ADDISON COUNTY — Recent changes to the U.S. Postal Service will be delaying delivery for most mail by up to a full day, according to information conveyed to the Addison Independent this week by local postal officials. They said the U.S. Postal Service had reduced the number of delivery times from two a day to just one: at 7 a.m.

According to a VTDigger story on Jan. 26, “Vermont is the latest region to join Regional Transportation Optimization, a new strategy that ends evening (or afternoon) collection of mail that’s more than 50 miles away from regional mail centers.”

Regional Transportation Optimization is one part of a years-long strategy of service cuts and other changes that began in 2021 under former Postmaster Louis DeJoy, who was appointed by President Trump during his first term and has been making substantial cuts to the agency ever since. After much criticism, DeJoy left the post last year and has been replaced by the newly appointed Postmaster General David Steiner.

“The postal service has said the plan is essential for making its operations efficient and financially self-sustaining,” read the VTDigger story, adding that “critics of the program say there’s been a lack of transparency in how the plan could affect the speed and quality of service throughout the country.”

VTDigger quoted Steve Hutkins, an advocate who runs the Save the Post Office website, saying there had been “no signs at post offices or other notices to customers letting them know that their mail will be sitting at the back of the post office overnight…. ‘The Postal Service doesn’t want the public to pay any attention to this change in its transportation policies and the slower service standards (delivery times) that the change is causing,’ Hutkins said via email.”

The change for first-class mail means that the USPS has shifted many parts of Vermont from a two-day service standard to a three-day service standard, and it can take up to five days to reach other parts of the country.

There are some exceptions, Hutkins said. Local mail in places close to Vermont’s two Local Processing Centers, located in Burlington and White River Junction, could still go to those facilities and be processed more quickly than mail going to Springfield, Mass.

To keep delivering its weekly print edition to all county subscribers each Friday (the same day it currently arrives) the Addison Independent staff will deliver the newspaper in walk-sorted sequence to as many local post offices within Addison County as possible, in cooperation with local post offices.

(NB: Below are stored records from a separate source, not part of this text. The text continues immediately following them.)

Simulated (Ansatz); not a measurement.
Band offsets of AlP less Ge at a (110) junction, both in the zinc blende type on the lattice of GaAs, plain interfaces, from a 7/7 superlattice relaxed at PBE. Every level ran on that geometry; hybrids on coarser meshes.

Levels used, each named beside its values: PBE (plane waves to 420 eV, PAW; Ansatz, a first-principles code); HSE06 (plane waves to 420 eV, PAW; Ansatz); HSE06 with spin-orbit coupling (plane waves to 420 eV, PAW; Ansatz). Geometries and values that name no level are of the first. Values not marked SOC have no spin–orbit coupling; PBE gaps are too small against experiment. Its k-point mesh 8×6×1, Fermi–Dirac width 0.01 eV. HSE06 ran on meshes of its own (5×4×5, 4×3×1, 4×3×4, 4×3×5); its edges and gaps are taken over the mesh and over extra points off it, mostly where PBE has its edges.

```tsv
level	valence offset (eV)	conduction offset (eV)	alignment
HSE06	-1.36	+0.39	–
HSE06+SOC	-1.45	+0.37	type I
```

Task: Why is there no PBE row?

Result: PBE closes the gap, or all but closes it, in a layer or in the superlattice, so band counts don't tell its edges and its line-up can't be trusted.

“It will definitely cost us more money to make those deliveries,” said Addison Independent publisher Angelo Lynn, “but in light of more cuts to the Post Office, and knowing how important it is for subscribers to get the news by that Friday, we’ll do what we can to make that possible.”

Lynn added that because the newspaper had no warning of the changes, the newspaper hopes its delivery to local post offices will be well received, but noted it was not able to connect with every county post office by phone or email as of this Wednesday.